Las Vegas. Gondola rides, replicas of the Pyramids + 24/7 hedonism on tap - it at the very least, garners an opinion from most.
Despite raised eyebrows as to why we were there for Proptech purposes, (one Fund manager wryly checked that we had not mistaken Korean boy band sensation BTS, who were playing in Vegas, for the Proptech company VTS), Las Vegas represents many of the challenges we are seeing in market today.
Sorry, I am just going to mute myself… somebody has just won at the slots
With over 7,000 rooms + suites + 11,000 sqm of casino floor, if nothing else, the Venetian Hotel complex is a place where your pedometer will make for good reading. Surprisingly for us, there was a co-working space, a strong, craps throw (30 meters) from the smoke-filled gambling halls.

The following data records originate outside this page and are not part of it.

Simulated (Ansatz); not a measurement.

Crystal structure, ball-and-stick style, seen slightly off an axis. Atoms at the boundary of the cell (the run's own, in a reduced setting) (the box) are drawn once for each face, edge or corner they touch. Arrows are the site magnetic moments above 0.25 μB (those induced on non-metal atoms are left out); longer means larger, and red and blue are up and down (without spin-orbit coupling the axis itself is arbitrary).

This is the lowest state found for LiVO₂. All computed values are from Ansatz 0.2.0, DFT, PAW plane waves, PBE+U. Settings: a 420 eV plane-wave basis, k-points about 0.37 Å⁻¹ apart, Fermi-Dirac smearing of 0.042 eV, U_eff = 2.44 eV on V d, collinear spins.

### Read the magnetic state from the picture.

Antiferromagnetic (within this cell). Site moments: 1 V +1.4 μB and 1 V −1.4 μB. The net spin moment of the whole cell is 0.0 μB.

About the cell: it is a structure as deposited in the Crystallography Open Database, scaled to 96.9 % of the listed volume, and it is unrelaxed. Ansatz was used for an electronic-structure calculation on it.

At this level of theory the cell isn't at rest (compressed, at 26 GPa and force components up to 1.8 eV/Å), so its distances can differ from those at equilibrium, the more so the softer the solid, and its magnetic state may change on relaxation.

Evidently, addressing space utilization has even forced some of the non-traditional work places to account for the new world we live in + how we consume space.
In our view, this highlights how portfolios of the future really do need to be versatile for the evolving needs of the user. Longer term, we question if the traditional asset classification (+ core metrics) of real estate may be losing relevance with our use of space, having changed, potentially, forever.
Viva Las Vegas….
As the image from Politico shows, Las Vegas is one of many cities that has seen net migration where the traditional “mega cities” have seen a net loss in population. This is in part reflected in the Zillow home value index which has home values increasing by 25% over the last 12 months in Vegas.
Looking to the wider region, U-Haul, the omnipresent truck hire company, has data further illustrating this migration shift, with Arizona ranked as the #5 destination for truck renters hiring a one-way rental. With California, New York + Chicago being some of the top ranked states as the starting point, for these one way departures, with many also heading to Florida + Texas. The reconfiguration of the population is a real phenomenon.
So does the concept of “amenities” for CRE now encompass proximity to a 4 patty-burger and couple of hands of Texas hold‘em whilst Celine Dione plays at a nearby concert hall.? Or is it a reflection of a mobile enabled workforce, choosing affordability, heat and some vibrant activities - especially as we see a lot of the traditional cities lose their essence.? One to ponder, but when we view this through an ESG lens, the ramifications of these shifts are concerning.
Wat-er is the problem with this?
Vegas has for a long time been suffering from a major water shortage. Fed 90% of its drinking water from Lake Mead, the Lake (formed from the Hoover Dam) is at its lowest level since 1937.
All non-functional grass is banned from Vegas by 2026 (due to the water it takes to keep it alive) accounting for nearly 1/3 of all grass in the Las Vegas valley. Semi-conductor behemoths like TSMC (which makes 50% of the world’s semiconductors) are building a $12bn plant in order to counter the global, semiconductor concentration risk, in nearby Nevada.
Making semi-conductors is a water zapping industry - TSMC’s production “fab” (factory) is estimated to use 2-4 million gallons of water a day (!) to cool down the equipment. The same water consumption of 15,000 to 30,000 people.
Water rationing is being applied across the West/South West and with greater pressure on things like water supply, the requirement or momentum for tech enabled solutions has to be significant.
But aren’t they building that $1bn Madison Square Garden Sphere arena - so it can’t be all bad?
Yes they are! And in true Vegas style it straddles the line between needless + awesome pretty well. 18k spectator stadium with the largest ever wraparound digital screen in the world (15,000 square meters) with the sound system being delivered through the floorboards. A city based on attracting external revenue through entertainment and “pizzazz”, it will be extremely interesting to see how it continues to WOW crowds whilst managing the issues discussed.
Ok so what happens now?
Vegas it seems will continue to be Vegas, whilst like many economies, it wrestles with concepts such as space utilization - asset valuations - affordability - ESG - “Smart Cities” + supply chain risk.
As we have said for a long time, adopting Proptech is not formulaic + is bespoke to the use case(s). There are a number of factors impacting your strategy and selection. Sourcing + adoption has to be viewed with deep consideration of a myriad of interconnected factors.
At the PTC, we do this + we understand that the nuances of the need are paramount to a successful strategy execution.
We will watch closely the developments in Las Vegas and view a great city evolving with the changing times, and look beyond the superficial real estate Circus Circus.